Tuesday, April 17, 2012

Bahrain Formula 1 Foto Round-Up

Certainly visitors here require no further discussion of the controversy surrounding the upcoming Bahrain Grand Prix on April 22. Given the length and breadth of the continuing discussion, I imagine most of what can be said has been said. (It was perhaps best said in this op-ed.) And, if some element still has been left out at this point, there's a good chance it's covered in Amnesty International's new 58-page report (summary here) on Bahrain's (non-)implementation of post-BICI "reforms," whose authors note,
"With the world's eyes on Bahrain as it prepares to host the Grand Prix, no-one should be under any illusions that the country's human rights crisis is over."
In lieu of rehashing the same points, then, I offer instead the following round-up of all of the Formula 1 images I have accumulated (including some from last year)--from pro-government and opposition forums, Twitter, etc.--along with grades. Because you gotta have grades.
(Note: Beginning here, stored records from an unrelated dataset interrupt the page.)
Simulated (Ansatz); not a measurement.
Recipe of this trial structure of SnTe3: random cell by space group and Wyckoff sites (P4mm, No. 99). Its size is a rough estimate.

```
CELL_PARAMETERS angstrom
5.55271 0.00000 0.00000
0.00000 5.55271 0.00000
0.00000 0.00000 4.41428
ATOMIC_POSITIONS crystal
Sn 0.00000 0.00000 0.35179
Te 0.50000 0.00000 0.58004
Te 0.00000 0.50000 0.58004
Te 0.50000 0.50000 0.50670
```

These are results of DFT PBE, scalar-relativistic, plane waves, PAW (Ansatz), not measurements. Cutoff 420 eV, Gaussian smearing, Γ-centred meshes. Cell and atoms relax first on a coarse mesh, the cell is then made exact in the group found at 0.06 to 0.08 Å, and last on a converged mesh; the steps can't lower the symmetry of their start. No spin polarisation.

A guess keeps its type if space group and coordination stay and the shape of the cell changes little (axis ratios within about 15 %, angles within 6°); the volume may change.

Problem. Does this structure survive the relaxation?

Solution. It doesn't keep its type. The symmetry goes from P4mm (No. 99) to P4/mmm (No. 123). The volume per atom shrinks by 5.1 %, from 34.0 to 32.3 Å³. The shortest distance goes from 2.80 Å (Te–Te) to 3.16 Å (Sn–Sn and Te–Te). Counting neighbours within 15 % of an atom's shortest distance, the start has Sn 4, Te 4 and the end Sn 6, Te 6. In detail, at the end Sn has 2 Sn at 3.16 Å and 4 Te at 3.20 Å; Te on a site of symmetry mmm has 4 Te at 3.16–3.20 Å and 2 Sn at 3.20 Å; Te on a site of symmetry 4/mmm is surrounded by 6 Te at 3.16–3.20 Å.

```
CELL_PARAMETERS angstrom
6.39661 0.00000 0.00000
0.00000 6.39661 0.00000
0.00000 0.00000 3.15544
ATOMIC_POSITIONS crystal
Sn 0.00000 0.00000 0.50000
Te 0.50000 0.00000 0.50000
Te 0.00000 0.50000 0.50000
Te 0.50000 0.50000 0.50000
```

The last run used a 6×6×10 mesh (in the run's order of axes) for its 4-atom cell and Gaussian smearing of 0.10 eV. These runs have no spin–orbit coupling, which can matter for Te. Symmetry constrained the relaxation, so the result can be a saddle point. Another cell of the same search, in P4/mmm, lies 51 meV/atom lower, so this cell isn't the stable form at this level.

Ok, here we have an oldie but a goodie. A concise message; incorporation of Saudi, American, and British flag elements; and King Hamad driving a Kalashnikov--all in all, that's pretty good.

B+


Another throwback. Here, though, we'll have to deduct points for Bernie's driving a Mercedes rather than some sort of Kalashnikov-F1 transformer. Also the blood is a little Mortal Kombatish.

B-


Woah! Way too much blood here--is that a protester or someone preforming tatbir?--and the message is too long and literal. It's like that PowerPoint presentation consisting of full paragraphs copied onto slides. You know what I'm talking about. Also the Photoshooping could use a bit of work.

C-


Ok, not a cartoon per se but deserving of inclusion here. Bonus points for the more subtle use of blood, the use of the Kalashnikov as the "F" in F1, and the use of the Bahraini flag in the F1 symbol. Also the degree of difficulty is high as it was all done in spray paint on a cement wall (in Barbar, I take it)--and, in all likelihood, while under the influence of tear gas. Too bad some government people probably snuck in that night to paint back over it.

A-


Now this is a masterpiece. Degree of difficulty is also high here as it cuts to the heart of the matter without the use of a slogan or blood. The bad Photoshopping is (I hope) purposely ironic, and the grayscale palette gives it a nostalgic feel, harking back to the days when Khalifa bin Salman was personally running over protesters in his Ford Model A.

A+


Also fine, but after the previous cartoon it's hard to rate it too highly.

B+


Alright, this is another one that's not a cartoon per se, but an announcement for an anti-Formula 1 protest scheduled for tomorrow ("details forthcoming," it says). Still, the use of the opposition figure photos to form the body of the F1 car, and the February 14 coalition logo as the wheel--that's pretty good work. On the other hand, the alteration of the name "Formula One" to "Formula Blood" doesn't work so well in English. Let's see if al-Wifaq can respond to this direct challenge to its electronic protest flier authoritay.

B


Still another by Carlos Latuff. It covers all the bases, for sure, but again is rather literal.

B+


Here the cartoonist for The Independent is having a go at it. The car is too schizophrenic for me: is it an F1-tank or an F1-Titanic? But then King Hamad also seems to be wearing a Darth Vader mask. What's up with that? Confused all the way around.

B-


We close with the sole pro-government Formula 1 image I've come across. It gets an extra point for the use of untraditional materials, and a lot of points for the 'Isa Qasim "crush him!" reference. It's pretty grainy, though, and the horrible Photoshopping appears not to be ironic bad but plain old "I don't know what I'm doing" bad. Overall, I would have expected better from the pro-governments.

B+


Update: I debated whether to include this photo, which is only tangentially related to the Formula 1 and so doesn't exactly fit the theme. However, the sheer degree of difficulty involved in climbing atop the Bahraini Embassy in London--requiring indeed a Houzman-like ability to scale walls--deserves recognition here. (We'll set aside the claim of the Bahraini Foreign Ministry that these "terrorists" actually climbed from an adjacent building.)